Look through the warnings to see anything is obviously wrong. Note some xrefs are 
only ever in the core database and are left alone, these are sources like OTTG, 
OTTT, Vega_translation as these are set by the merging code (used by the 
genebuilders to produce the core database). 

NOTE: The xrefs are updated by deleting the sources it is updating and then adding
the new ones, so if we are not updating a source it will still stay in the core
database.


>xref_mapper.pl FINISHED NORMALLY


If you are happy with the messages we can now transfer the data to the core 
database. This is done by adding -upload to the command line (see above).
mapper2.out gives a sample output for this.

>Options: -file xref_input -upload
>running in verbose mode
>current status is tests_finished

Report the current status of the xref_database. This is used to work out what 
to do next. We can see here that the tests are finished and we are ready to 
load the data.


>Deleting data for EMBL from core before updating from new xref database
>Deleting data for EntrezGene from core before updating from new xref database
>Deleting data for GO from core before updating from new xref database
>Deleting data for goslim_goa from core before updating from new xref database
>Deleting data for IPI from core before updating from new xref database

Delete the data for the sources we are updating.

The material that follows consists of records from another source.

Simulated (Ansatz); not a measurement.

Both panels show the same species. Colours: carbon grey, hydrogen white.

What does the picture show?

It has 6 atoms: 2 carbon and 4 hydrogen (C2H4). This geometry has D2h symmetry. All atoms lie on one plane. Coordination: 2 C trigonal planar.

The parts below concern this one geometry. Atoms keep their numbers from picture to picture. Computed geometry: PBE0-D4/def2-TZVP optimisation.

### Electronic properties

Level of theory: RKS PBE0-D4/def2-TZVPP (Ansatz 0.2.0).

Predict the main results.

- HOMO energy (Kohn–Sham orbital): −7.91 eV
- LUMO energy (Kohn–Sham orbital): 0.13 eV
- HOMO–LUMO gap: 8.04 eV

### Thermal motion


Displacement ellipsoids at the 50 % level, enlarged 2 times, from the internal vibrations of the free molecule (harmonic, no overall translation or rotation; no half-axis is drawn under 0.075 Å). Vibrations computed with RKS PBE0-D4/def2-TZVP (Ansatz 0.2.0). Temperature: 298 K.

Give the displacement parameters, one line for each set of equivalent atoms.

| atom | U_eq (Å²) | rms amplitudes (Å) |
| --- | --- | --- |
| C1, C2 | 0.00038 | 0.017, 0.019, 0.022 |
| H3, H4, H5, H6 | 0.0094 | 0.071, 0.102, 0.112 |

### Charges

>updating (236) EMBL in core (for DEPENDENT xrefs)
>DEP 42665 xrefs, 94223 object_xrefs
>updating (39) EntrezGene in core (for DEPENDENT xrefs)
>DEP 21473 xrefs, 23897 object_xrefs
>	added 30853 synonyms
>updating (52) GO in core (for DEPENDENT xrefs)
>GO 4535
>updating (274) goslim_goa in core (for DEPENDENT xrefs)
>DEP 99 xrefs, 96927 object_xrefs
>updating (91) IPI in core (for SEQUENCE_MATCH xrefs)
>SEQ 35478
So we report the number and type of xrefs that are loaded.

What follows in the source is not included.